Monday, May 17, 2021

Rebus

You work with what you are given,
the red clay of grief,
the black clay of stubbornness going on after.
Clay that tastes of care or carelessness,
clay that smells of the bottoms of rivers or dust.
Each thought is a life you have lived or failed to live,
each word is a dish you have eaten or left on the table.
There are honeys so bitter
no one would willingly choose to take them.
The clay takes them: honey of weariness, honey of vanity,
honey of cruelty, fear.
This rebus - slip and stubbornness,
bottom of river, my own consumed life -
when will I learn to read it
plainly, slowly, uncolored by hope or desire?
Not to understand it, only to see.
As water given sugar sweetens, given salt grows salty,
we become our choices.
Each yes, each no continues,
this one a ladder, that one an anvil or cup.
The ladder leans into its darkness.
The anvil leans into its silence.
The cup sits empty.
How can I enter this question the clay has asked?

~Jane Hirshfield

Oscar Wilde said that if you know what you want to be, then you inevitably become it--that is your punishment--but if you never know, then you can be anything. There is a truth to that. We are not nouns, we are verbs. I am not a thing--an actor, a writer--I am a person who does things--I write, I act--and I never know what I am going to do next. I think you can be imprisoned if you think of yourself as a noun.


--Stephen Fry

 To use the world well, to be able to stop wasting it and our time in it, we need to relearn our being in it.

- Ursula Le Guin

 Tradition is the handing down of fire and not the veneration of ashes

—Gustav Mahler


The times are urgent; let us slow down.

--Dr. Bayo Akomolafe https://greendreamer.com/podcast/dr-bayo-akomolafe-the-emergence-network 

Life will break you. Nobody can protect you from that, and living alone won’t either, for solitude will also break you with its yearning. You have to love. You have to feel. It is the reason you are here on earth. You are here to risk your heart. You are here to be swallowed up. And when it happens that you are broken, or betrayed, or left, or hurt, or death brushes near, let yourself sit by an apple tree and listen to the apples falling all around you in heaps, wasting their sweetness. Tell yourself you tasted as many as you could.

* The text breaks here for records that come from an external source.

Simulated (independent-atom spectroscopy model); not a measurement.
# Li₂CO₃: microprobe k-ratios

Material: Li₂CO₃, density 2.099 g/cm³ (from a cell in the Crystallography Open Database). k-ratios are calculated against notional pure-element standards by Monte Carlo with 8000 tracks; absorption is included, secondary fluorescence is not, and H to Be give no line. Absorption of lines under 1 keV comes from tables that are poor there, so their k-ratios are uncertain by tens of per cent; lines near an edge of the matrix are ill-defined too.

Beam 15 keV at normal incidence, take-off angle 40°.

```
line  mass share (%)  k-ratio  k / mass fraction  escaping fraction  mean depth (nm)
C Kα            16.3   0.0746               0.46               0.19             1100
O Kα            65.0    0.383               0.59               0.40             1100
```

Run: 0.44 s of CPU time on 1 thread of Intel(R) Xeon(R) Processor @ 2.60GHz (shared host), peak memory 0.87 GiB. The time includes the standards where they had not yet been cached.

-- Louise Erdrich, The Painted Drum


 People aren’t made to float through the air. Unless we know the weight of our bodies, unless we feel the force of gravity, we’ll forget what we are, we’ll lose ourselves without even noticing.

— Madeleine Thien


Wednesday, May 5, 2021

The Deepest Peace: Contemplations from a Season of Stillness

Many times I have testified of my suffering and written at length on race, gender, sexual orientation, and homelessness. Before I die, I must speak of peace. Life has not been all torment in this dark and mysterious body. And yet torment and peace are not separate. They come together in a world that pulls you toward violence and bends you down to pray for peace. Peace is there all along. In awakening to peace, the teachings of the earth have been beneficial for me…

[I walk in nature.] I see half-eaten birds and the dried bones of an animal unknown to me. It’s clear, in this peaceful desert, that peace is not the opposite of violence. Peace is in violence. It can only be seen by the open eyes of awareness...The experience of peace I’m discovering in the desert had always been with me in the city. I hadn’t let it in. I had made efforts at making peace. But “making peace” requires an idea and then action upon that idea. It’s not the same peace I speak of here. The peace being expressed in these writings doesn’t come from the mind, the lips, or from gentle actions. It doesn’t come from legislation made by governments or peacemaking movements. 

It’s a peace that appears without effort. Like the desert filling up my eyes. It appears like snow, wind, or rain. Peace arrives on its own if I don’t resist it. During years of chanting and meditation, the habit of fighting against what was in front of me rose and dissolved like waves in an ocean. There were times when I asked questions, critiqued, and took action. And there were times when confusion took over, the mind doubled down on itself. The only thing to do during those times was to breathe and be still. The body knows when to do this. Stillness is inherent. After suffering and resistance, the only thing left is contemplation of life and after contemplation, stillness, and after stillness, peace.